Following the death of her grandson in 1984, Frannie joined an AIDS support group. She was the only straight, white-haired, elderly woman in a group of young gay men. Frannie went on to change the landscape of HIV/AIDS education and services in Maine, helping to establish Maine’s first AIDS hotline in 1985, Portland’s The AIDS Project (TAP) in 1985, and co-founding Peabody House in 1995.
For over 10 years, Frannie led a weekly support group for mothers, friends and family members of people with HIV/AIDS. The national leader in the Colonial Dames talked openly about condoms and sexuality to whomever would listen and was a staunch supporter of gay rights. Frannie testified before the Maine Legislature on the gay rights bill and in her final years was the Grand Marshall for the annual Gay Pride Parade in Portland.

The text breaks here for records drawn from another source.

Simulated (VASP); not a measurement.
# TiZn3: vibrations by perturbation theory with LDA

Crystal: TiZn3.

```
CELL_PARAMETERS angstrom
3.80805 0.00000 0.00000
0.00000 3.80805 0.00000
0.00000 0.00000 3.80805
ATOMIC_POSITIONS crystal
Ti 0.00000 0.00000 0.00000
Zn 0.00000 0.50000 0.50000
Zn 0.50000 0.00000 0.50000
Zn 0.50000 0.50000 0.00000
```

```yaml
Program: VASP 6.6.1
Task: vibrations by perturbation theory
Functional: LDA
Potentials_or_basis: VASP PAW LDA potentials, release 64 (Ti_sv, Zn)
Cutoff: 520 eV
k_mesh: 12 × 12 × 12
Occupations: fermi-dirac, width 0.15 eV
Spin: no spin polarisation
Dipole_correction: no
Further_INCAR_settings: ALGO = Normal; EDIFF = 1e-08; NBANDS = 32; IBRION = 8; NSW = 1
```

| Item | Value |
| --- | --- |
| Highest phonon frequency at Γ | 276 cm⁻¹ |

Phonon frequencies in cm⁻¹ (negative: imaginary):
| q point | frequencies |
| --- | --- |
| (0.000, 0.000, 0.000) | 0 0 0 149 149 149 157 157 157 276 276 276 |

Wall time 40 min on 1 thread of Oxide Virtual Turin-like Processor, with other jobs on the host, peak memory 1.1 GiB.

Following her death in June 2001, leaders from both Peabody House and The AIDS Project decided that naming the new, merged organization Frannie Peabody Center was the most fitting way to honor her legacy of service and advance compassionate care for years to come.
Recognized in Maine and nationally for her extraordinary leadership in the HIV/AIDS epidemic, Frannie Peabody’s remarkable life of service and activism is an inspiration to all of those who work and volunteer at Frannie Peabody Center.